Bread! Education! Freedom!

Bread, education, freedom: the three basic human rights according to students who started a rebellion on November 17th, 1973 in Athens against the dictator, and finally managed to initiate something that would bring dictatorship in my country to an end.

But how different is our government today, especially on the subject of education? My country has been severely damaged by the economic crisis, making it difficult for many to even have food on the table for their family, or even for themselves. Also, freedom of speech has been wiped out by the media that, instead of focusing on the peace demonstrations fighting for our rights or opinions, they prefer to focus on the minority that joined the group and that starts vandalizing the city of Athens, and using it as propaganda and spreading havoc to the rest of the world, eventually creating stereotypes about my country. Freedom of speech is coming to an end, but what about education? In my country, a war has just started last week between the Minister of Education, and professors and students of third level education. But let me start from the beginning and get you to understand this better.

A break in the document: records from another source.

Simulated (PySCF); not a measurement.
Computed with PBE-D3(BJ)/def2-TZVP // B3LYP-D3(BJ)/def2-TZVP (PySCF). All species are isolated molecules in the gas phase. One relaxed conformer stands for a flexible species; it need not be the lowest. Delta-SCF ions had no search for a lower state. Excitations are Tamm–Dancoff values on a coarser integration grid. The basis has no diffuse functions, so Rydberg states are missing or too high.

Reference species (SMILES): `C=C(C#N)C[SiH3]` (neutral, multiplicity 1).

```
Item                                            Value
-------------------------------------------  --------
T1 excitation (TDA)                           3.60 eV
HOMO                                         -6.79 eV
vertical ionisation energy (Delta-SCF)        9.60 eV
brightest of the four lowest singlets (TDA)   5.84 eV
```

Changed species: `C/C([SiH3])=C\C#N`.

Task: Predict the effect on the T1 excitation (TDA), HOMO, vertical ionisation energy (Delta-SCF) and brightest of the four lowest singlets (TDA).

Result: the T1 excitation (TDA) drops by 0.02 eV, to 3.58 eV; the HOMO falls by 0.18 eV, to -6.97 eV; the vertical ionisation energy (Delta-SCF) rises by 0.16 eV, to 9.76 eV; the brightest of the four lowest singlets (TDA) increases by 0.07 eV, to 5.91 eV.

I study Accounting at the Technical Educational Institution (TEI) of Patra. It is, if not the best, one of the best throughout my country when it comes to Accountancy. It is a department within the  Faculty of Management and Economics (FME), where there are three other departments. The TEI of Patra has three faculties, and is one of the oldest TEI in Greece, with at least 25000 students altogether. Throughout the year, I heard that many departments of TEI throughout the country would either be absorbed by other departments, or would be closed down. “This is ridiculous,” was my only thought on the subject, and did not dwell on it more, because it sounded as if people were underestimating the Minister of doing something so stupid and creating rumors.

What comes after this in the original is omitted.